As reported by BBC news, in a Q&A with the National Parent Forum of Scotland, education secretary John Swinney announced that current plans were to hold a full exam diet in 2021
Teacher predictions were moderated by the SQA, resulting in a methodology that disproportionately affected pupils from deprived backgrounds.
A week after results were sent out, Swinney announced that grades would revert back to original teacher predictions. As a result of the changes, the National 5 pass rate was 88.9%, the Higher pass rate was 89.2% and the Advanced Higher pass rate was 93.1% – up from 78.2%, 74.8% and 79.4% respectively in 2019. Compared with the moderated results, these increased by 7.8, 10.3 and 5.5 percentage points respectively.
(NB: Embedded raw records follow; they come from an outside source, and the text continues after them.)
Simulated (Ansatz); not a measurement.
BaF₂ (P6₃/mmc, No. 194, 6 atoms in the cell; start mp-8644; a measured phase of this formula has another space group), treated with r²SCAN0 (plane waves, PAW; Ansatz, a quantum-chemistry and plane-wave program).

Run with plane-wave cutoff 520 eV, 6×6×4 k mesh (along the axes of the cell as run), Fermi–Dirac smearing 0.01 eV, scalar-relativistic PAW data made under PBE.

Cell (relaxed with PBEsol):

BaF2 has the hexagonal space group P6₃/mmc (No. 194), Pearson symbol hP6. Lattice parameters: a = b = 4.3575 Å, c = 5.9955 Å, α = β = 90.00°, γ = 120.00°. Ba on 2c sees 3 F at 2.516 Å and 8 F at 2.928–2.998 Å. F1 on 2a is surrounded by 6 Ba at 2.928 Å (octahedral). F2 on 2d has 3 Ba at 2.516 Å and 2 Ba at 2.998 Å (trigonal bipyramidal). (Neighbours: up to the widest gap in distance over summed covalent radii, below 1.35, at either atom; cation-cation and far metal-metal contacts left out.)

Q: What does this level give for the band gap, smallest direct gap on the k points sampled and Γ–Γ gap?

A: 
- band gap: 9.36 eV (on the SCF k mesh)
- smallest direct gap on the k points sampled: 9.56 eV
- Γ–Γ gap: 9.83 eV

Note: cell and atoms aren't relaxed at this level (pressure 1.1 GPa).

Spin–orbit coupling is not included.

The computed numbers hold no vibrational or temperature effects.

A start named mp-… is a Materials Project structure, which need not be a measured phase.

Swinney added that his main priority was fairness, saying: “I can’t foresee how much disruption there will be between now and next spring, either on individual, class or school level.
“I am determined to ensure every student has fairness and a fair crack at the whip next year, no matter their experience.”
Swinney also apologised again for the “stress and anxiety” caused by the moderated grades. He said: “When it became apparent there were a number of unfair outcomes, I took the decision to direct the SQA to base exam results on the basis of teacher estimates, to recognise the challenges pupils faced.
“I recognise that it caused a lot of stress and anxiety on young people and I reiterate my apology for that.
“We didn’t want to cause that stress and for that I unreservedly apologise.”
The SSTA teaching union has already called for next year’s exam diet to be cancelled. And the largest teaching union, the EIS, has previously argued that some students should not sit exams next year – such as S4 students who intended to continue with a subject in S5.